Russia’s CA surplus climbs to USD38.8bn in Q4’18

The CA surplus picked up to USD38.8bn in Q4’18, bringing the 2018 surplus to an all-time high of USD114.9bn or 7% of GDP, according to the preliminary figures published by the CBR. This compares to only 2.1% in 2017 and it is also slightly better than the USD112bn forecast by the CBR in the latest inflation report from December.

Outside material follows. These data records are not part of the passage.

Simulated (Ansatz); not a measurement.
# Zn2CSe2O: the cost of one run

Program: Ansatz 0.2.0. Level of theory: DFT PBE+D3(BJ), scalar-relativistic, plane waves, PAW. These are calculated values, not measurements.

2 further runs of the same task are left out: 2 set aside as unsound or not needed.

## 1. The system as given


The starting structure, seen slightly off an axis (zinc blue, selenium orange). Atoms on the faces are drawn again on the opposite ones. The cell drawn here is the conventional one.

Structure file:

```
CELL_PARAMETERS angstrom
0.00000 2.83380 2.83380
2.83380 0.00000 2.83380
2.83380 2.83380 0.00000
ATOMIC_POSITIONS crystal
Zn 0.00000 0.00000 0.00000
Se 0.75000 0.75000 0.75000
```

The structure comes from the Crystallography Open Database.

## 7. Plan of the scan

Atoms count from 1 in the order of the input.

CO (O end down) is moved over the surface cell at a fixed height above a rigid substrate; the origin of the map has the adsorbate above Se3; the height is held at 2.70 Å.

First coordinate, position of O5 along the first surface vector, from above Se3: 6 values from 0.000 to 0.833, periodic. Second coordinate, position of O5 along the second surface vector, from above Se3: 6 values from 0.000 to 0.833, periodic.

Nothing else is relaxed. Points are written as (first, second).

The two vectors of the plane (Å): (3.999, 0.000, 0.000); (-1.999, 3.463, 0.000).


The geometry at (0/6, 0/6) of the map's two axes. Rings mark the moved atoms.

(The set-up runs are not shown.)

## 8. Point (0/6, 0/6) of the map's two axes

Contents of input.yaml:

The breakdown shows that the improvement is almost entirely a result of higher exports as they rose by 25.4% in 2018, driven by 37% increase in oil exports. Exports of oil products and natural gas also had a significant impact and overall the oil&gas sector was responsible for over 75% of the export growth. Subdued import growth was another reason for the strong result as it rose by just 4.6% in 2018, constrained by weak demand. Services, primary and secondary income accounts also contributed to the higher CA surplus, but the amounts are rather small. The biggest impact came from primary income, where the deficit shrank by USD2bn in Q4 and USD1.4bn in the entire 2018.

The financial account posted outflows of USD77bn in 2018 after only USD14bn in 2017. Net private sector capital outflows picked up to USD36.5bn in Q4 and USD67.5bn in the entire 2018. This is a lot higher than USD25.2bn in 2017, but it does not represent true capital flight. The main impact comes from the suspension of forex purchases by the CBR in August last year, which causes the large CA surplus to be offset in the financial account, rather than in CBR reserves. We estimate this effect at USD33bn in 2018. Sanctions and withdrawal of non-residents from Russian assets had a significantly smaller overall effect. According to the breakdown, the federal government reduced its debt to non-residents by USD5.4bn in the entire 2018. Both banks and the real sector were repaying external debt and increasing foreign assets. CBR forex reserves rose by USD38.2bn in 2018, mainly a result of the forex purchases during the seven months of the year.